Hypothesis Testing Example
Suppose we have a quarter, and we want to decide if that quarter is fair or not. We toss the quarter 200 times and observe 110 heads. Test if the quarter is fair or not. Use a 5% level of significance.
The key word "Test" is what tells us that we are doing a hypothesis test.
Hypotheses: We must decide what parameter we are testing about: p or µ. That is, is the problem asking about a proportion/percentage, or is it asking about an average/mean? In this case, a coin would be considered fair if the true proportion of heads was 0.5, so our parameter must be p.

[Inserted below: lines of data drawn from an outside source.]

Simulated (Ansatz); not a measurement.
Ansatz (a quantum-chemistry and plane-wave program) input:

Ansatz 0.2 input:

Now we must set up our hypotheses regarding p. We are trying to test if the coin is fair or not. A fair coin would be one where p = 0.5, while an unfair coin would be any other one, i.e. where p ≠ 0.5. These are our two hypotheses: p = 0.5 and p ≠ 0.5. The one with the equal sign is always the H0, so now we have our hypotheses:
H0: p = 0.5
H1: p ≠ 0.5
Alpha: The alpha value is also sometimes called the significance level of the test. Sometimes it is given in a problem, but if not, you can make your own choice, with α = 0.05 being a good choice. This time we were told to use a 5% significance level, so:
α = 0.05
Decision Rule: This is a statement that tells us how we will make our choice between the hypotheses after we look at the data. In particular, it will tell us what will be necessary for us to reject H0.
We must make the following decisions:
a) What statistic is best to talk about our parameter of interest, and what standard statistic does that statistic turn into (so we can use a table)? If our parameter was µ, then we would use the statistic X-bar, which would turn into a standard statistic of either z or t (depending on if we know σ or not). But this time our parameter is p, so our best statistic is p-hat, which turns into a standard statistic of z.
b) What form will our decision rule take? There are three options, and they all depend on the form of H1.
- If H1 has a > sign, then our test is a one-tail upper tail test, and our decision rule will be of the form "If std stat > critical value, then reject H0."
- If H1 has a < sign, then our test is a one-tail lower tail test, and our decision rule will be of the form "If std stat < -critical value, then reject H0."
- If H1 has a ≠ sign, then our test is a two-tail test, and our decision rule will be of the form "If std stat > critical value, or std stat < -critical value, then reject H0."
In our example, H1 has a ≠ sign, so our decision rule will take the form "If std stat > critical value, or std stat < -critical value, then reject H0."
c) What critical values chop off the right amount of area? Our alpha value is the amount of area we need to have in one or both tails, depending on if this is a one- or two-tail test. If it is a one-tail upper tail problem, then we find the z- or t-score that chops off the alpha area in the upper tail. If it is a one-tail lower tail problem, then we find the z- or t-score that chops off the alpha area in the lower tail. And if it is a two-tail problem, then we split the alpha area in half, and find the z- or t-score that chops off that half-area in the upper tail (remembering that the negative of that score will chop off the matching area in the lower tail.) On our example, we split the alpha = 0.05 area in half, to get half-area = 0.025, and we look for the z-score that chops off an area of 0.025 in the upper tail. That z-value would be 1.96.
Putting all of that together, we get the following decision rule:
DR: If z > 1.96 or z< -1.96, then reject H0.
Statistic: Now we must calculate the statistic (z-score or t-score) we identified in our decision rule. In our example, our statistic is p-hat = 110/200 = 0.55, and we must turn it into a z-score. Since p-hat has a normal distribution with mean of p and standard deviation of sqrt(pq/n), and since H0 tells us that p = 0.5, we know the mean is p = 0.5 and std dev is sqrt(pq/n) = sqrt(0.5*0.5/200) = 0.0354. So the z-score is:
z = (0.55 - 0.50)/0.0354 = 1.41.
Conclusion 1: We look at the statistic we calculated, and we plug it into our decision rule to make our decision. In our example, since z = 1.41 is NOT more than 1.96, nor is it less than -1.96, we fail to reject H0. That is conclusion 1:
Fail to reject H0.
Conclusion 2: We translate our conclusion into English, as though we were summarizing what we found for someone who maybe didn't know statistical lingo, or perhaps had asked us a particular question. In our example, we failed to reject H0, which means we voted for H0, so we voted for the coin being fair. That is one way to state this 2nd conclusion:
The coin is fair.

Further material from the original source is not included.